A new University of Colorado at Boulder study shows the periodic "breathing" of Earth's upper atmosphere that has long puzzled scientists is due in part to cyclic solar wind disturbances, a finding that should help engineers track satellites more accurately and improve forecasts for electronic communication disruptions.
Aerospace engineering sciences department Associate Professor Jeff Thayer said the outer, gaseous shell of the atmosphere, known as the thermosphere, is known to expand and contract as it exchanges energy with the space environment, causing changes in thermosphere density. Changes in thermosphere density can alter the atmospheric drag of satellites, causing them to deviate from their predicted paths and complicating tracking and orbital adjustment maneuvers, he said.
While extreme ultraviolet radiation from the sun is the dominant mechanism that causes the thermosphere to "breathe," the new CU-Boulder study indicates high-speed wind from the sun triggers independent breathing episodes by creating geomagnetic disturbances, heating the thermosphere and altering its density. The wind streams are generated by relatively cool pockets on the sun's surface known as solar coronal holes that periodically rotate around the sun's surface, said Thayer.

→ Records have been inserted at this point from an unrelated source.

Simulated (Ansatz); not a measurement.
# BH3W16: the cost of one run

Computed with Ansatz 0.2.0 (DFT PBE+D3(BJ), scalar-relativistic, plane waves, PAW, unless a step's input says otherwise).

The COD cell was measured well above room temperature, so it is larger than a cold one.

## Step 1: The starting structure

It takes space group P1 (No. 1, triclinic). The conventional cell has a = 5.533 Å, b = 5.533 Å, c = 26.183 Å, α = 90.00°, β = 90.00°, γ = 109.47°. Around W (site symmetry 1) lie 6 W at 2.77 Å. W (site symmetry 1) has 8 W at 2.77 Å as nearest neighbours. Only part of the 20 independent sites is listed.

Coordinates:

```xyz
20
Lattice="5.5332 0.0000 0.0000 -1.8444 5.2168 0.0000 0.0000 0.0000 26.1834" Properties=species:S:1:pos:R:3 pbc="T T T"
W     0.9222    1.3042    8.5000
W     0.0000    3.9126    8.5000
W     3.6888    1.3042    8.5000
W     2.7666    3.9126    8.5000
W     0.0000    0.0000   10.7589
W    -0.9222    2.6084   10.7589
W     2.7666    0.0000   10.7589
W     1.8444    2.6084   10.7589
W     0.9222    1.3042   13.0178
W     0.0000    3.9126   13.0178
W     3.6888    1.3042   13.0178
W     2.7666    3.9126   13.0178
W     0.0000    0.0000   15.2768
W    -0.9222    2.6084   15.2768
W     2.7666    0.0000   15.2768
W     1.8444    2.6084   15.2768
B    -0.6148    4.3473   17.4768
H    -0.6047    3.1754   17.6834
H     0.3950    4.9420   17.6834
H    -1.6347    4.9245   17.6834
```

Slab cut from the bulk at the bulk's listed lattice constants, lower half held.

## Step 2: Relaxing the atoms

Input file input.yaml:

"We were surprised to find the density changes were so consistent in our observations," said Thayer, lead study author. "Because of the huge increase in satellite activity in recent years, finding this new thermosphere breathing mechanism should help improve our models and increase the accuracy satellite tracking and collision avoidance."
A paper on the subject was presented at the Fall Meeting of the American Geophysical Union held Dec. 15 to Dec. 19 in San Francisco. Co-authors included Research Associate Jiuhou Lei, Professor Jeffrey Forbes, Research Associate Eric Sutton and Professor Steve Nerem of CU-Boulder's aerospace engineering sciences department.
The thermosphere begins at about 60 miles above Earth and extends to about 300 miles in altitude. The thermosphere gas is known to expand and contract on a 27-day solar rotation period due to changes in extreme UV radiation, said Thayer. The new findings indicate the thermosphere also has periodic oscillations occur at four-to-five days, six-to-seven days and nine-to-11 days caused by the violent effect of the high-speed soar winds interacting with Earth and transferring energy through auroras and enhanced electric currents.
The team used data from the German Challenging Minisatellite Payload, or CHAMP, and the NASA Advanced composition Explorer satellite to measure the solar wind properties, The research was funded by a five-year, $7 million grant from the U.S. Air Force Office of Scientific Research to a CU-Boulder aerospace engineering science group led by Forbes.
In addition to helping monitor density changes in the thermosphere, the new findings should help researchers track the growing amount of space debris in the upper atmosphere that can damage satellites and threaten astronauts, said Thayer. Last year a ground-based Chinese missile was used to intentionally destroy an aging Chinese meteorological satellite, creating thousands of chunks of debris in low-Earth orbit, a region heavily used by spacecraft, including the International Space Station.
A better understanding of the characteristics of the thermosphere should also help scientists and engineers adjust radio communications and GPS signals during periods of significant solar wind activity, he said.